> On Mar 26, 2025, at 13:24, Robert Elz <k...@munnari.oz.au> wrote:
>
> You're totally misunderstanding the problem. The tzcode part is almost
> 100% irrelevant in all of this, updates to that are rarely all that
> important, and no-one much cares when downstream distributions incorporate
> them, typically there is a delay of several years between when some new
> feature there is added, and when it might start being used.
I mentioned it only because it's not uncommon for release-related timing to be
complicated by data cohabitating with code. It's great if that's not an issue
for tzdb, as it definitely has been an issue for other, perhaps more
complicated projects. By asking that question, I was fishing for the historical
perspective that Paul provided, not making an assertion.

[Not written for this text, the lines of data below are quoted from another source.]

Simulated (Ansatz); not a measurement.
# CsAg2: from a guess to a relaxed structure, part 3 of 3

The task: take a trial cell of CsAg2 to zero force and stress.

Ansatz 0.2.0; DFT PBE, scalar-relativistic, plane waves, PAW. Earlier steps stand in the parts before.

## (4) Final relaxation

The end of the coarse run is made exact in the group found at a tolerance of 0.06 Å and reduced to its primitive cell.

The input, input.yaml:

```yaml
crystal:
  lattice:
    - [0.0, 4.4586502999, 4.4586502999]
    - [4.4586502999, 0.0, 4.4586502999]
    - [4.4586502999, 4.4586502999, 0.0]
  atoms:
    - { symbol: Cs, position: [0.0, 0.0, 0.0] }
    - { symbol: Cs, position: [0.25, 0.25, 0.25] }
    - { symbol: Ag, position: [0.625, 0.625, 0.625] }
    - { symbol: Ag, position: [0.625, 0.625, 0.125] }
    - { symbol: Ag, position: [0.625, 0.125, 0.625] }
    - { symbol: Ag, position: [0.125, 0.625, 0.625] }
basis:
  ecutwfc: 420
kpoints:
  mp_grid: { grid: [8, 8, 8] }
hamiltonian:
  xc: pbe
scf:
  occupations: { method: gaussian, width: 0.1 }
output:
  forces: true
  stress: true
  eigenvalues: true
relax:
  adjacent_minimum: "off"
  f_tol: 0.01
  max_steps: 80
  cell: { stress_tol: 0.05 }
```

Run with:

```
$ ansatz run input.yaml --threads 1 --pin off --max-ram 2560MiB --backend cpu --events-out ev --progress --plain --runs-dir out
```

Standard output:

> | But I'm of the opinion that the decision of whether to accumulate
> | changes or release them immediately as updates/patches should rest
> | with those consumers.
>
> It is all in publicly available git as I understand it, anyone able and
> willing to use git (which excludes me, I hate it) can fetch and update
> any time they want to. Few do.
Putting my OS package maintainer hat back on, I can offer up a few reasons that
can explain why few pull in updates external to any official tzdb release.
First, more effort and attention must be paid to track and maintain such
out-of-release (OOR) changes and these OOR changes must be periodically
reconciled. In some orgs, releasing packages with OOR changes can be harder to
justify, take a longer approval track to implement, allot testing time, and
release. In the case of tzdb, the process tends to get a lot smoother once the
production of a patch is predicated on a tangible versioned release from
upstream.
Taking in OOR changes also introduces a situation of version mismatch with
upstream. For example, if I ship tzdb 1234a in my OS, and a country commits to
a timezone change following that the release of 1234a, I have two options:
1. I can immediately pull in the new tzdb change from git and add it to my
product's existing 1234a code, essentially creating a "1234a+" release of my
own. I then run that through approvals, testing, and release; getting it into
the hands of downstream customers and users as an update.
2. Wait, for a possibly unknown amount of time, until 1234b is released. The
only delta between 1234b and 1234a may be just that one timezone change. I
would then issue an update versioned as 1234b.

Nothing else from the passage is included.